When I was studying electronics at my university there were 3 possible minors you could choose from: manufacturing, communications and control. I chose control as it was the one that most appealed to me, I also figured it was where I would get the most embedded development experience, my university hadn’t figured out a program specific to embedded design by then. I loved it, it was so much fun to get to see things moving, to get to influence physical variables I could experience. I have always been a fan of experience, and there was a peculiar tradeoff in that focus, I ignored theory. I loved programming, building circuits, calibrating them to get them to work better, but I never spent that much amount of time learning the math behind it all. Needless to say, I did study it, just not with so much passion as I did debugging my code or connecting things to other things. By the time I finished college I had been working as a technician for a company called Pegasus Control for about two years, when I finished they offered a position as a development engineer and I took it. Ironically enough, I didn’t again do much actual control. The systems we made did have some control features, but not the type where you have to use Matlab and spend hours figuring out coeficients, it was mostly measurement, and I enjoyed it all, but the little theory I had left got hidden in some corner of my brain.

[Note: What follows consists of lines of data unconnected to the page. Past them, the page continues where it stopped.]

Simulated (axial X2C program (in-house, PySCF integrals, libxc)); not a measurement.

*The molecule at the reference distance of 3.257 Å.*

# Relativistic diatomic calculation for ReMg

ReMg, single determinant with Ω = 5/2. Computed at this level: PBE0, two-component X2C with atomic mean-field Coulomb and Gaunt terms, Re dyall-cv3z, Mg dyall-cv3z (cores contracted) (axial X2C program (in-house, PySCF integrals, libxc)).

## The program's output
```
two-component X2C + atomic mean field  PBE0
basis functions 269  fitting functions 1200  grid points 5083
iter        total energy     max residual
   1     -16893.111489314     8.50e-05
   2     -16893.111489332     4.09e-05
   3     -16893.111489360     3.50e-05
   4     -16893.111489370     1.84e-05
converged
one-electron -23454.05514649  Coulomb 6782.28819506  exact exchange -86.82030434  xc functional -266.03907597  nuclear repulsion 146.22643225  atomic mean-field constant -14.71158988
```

In my current position I am now developing an actual motor control application and having to undig all those memories. I can handle all the programming, I understand the system concept, the inputs, outputs, I have basically built the whole system, but now I need to program some actual math into the thing. I’ve been reading application notes, books, etc. I have also found that there is enough code out there for me to reuse and simply ignore I don’t fully understand the math and now I’m wondering, should I? When I was learning programing I learned about this great concept called reusability, then, in the work place, reusability was the way to go, save time and get the product out the door as soon as possible. I then jumped from reusing to forcing others to reuse: “use this code, it works, don’t worry about it”. Now I’m back in the position where I can choose to reuse ignoring how it works, and I’m bothered byt it. I wasn’t bothered when my boss was breathing down my neck expecting everything to be before schedule (that is, when there actually was a schedule), but now I am, I know if I paste that function there it’ll work, it was written by a fellow who knows more about tha subject than me, and if I could dig out all these memories I have of my control theory, instead of painfully reading about them all again, I could get this thing done tomorrow and move on to the next project. I wish I had been a little more academic back then.
About a week ago a ran into my control professor from college, a really great teacher who has been teaching at my university for a lot of years. He is a control PHD. He was the one that motivated me to learn VHDL almost entirely by myself one semester just to see if I could implement a control system in an FPGA and thanks to whom I almost broke a laboratory bench trying to the position of control a 90 volt DC motor (I got some cool bruises as well). I told him that now I am working with real control and that I was really having fun with it and that if he was interested I could go to his class and talk to the students about the experience or maybe even colaborate on getting to do an actual motor control project (or some part of it) as interns. Turns out the university dropped the control program, now they are just getting one introductory control subject as part of the basic curriculum and that is it. I was sad to know this, I think he also is bummed out about it. Now they are focusing on teaching the students the immediate skills they need to actually get a job. This makes a lot of practical sense, I am quite sure that most of the skills I use for my day to day job were learned being an intern/technician and then in my first years as an engineer. But I learned them, it was just a lot of work. I wonder if I could have learned control that way, at this moment I am able to study back all this theory, because I took some subjects that covered all that material, now I am just remembering. Technology moves at such a fast pace I am concerned that adjusting college plans to the more recent trends will start to take the focus out of the basic theory that is behind all that we do. Maybe in the near future, there will be so much knowledge just on the embedded software world that a new college program will have to be made. Maybe some universities are already doing it. Maybe in time, theory will be only thought in higher degree programs, maybe only PHDs will know how to design transistor circuits in the future. Maybe I’m just exagerating…I usually am. What do you think?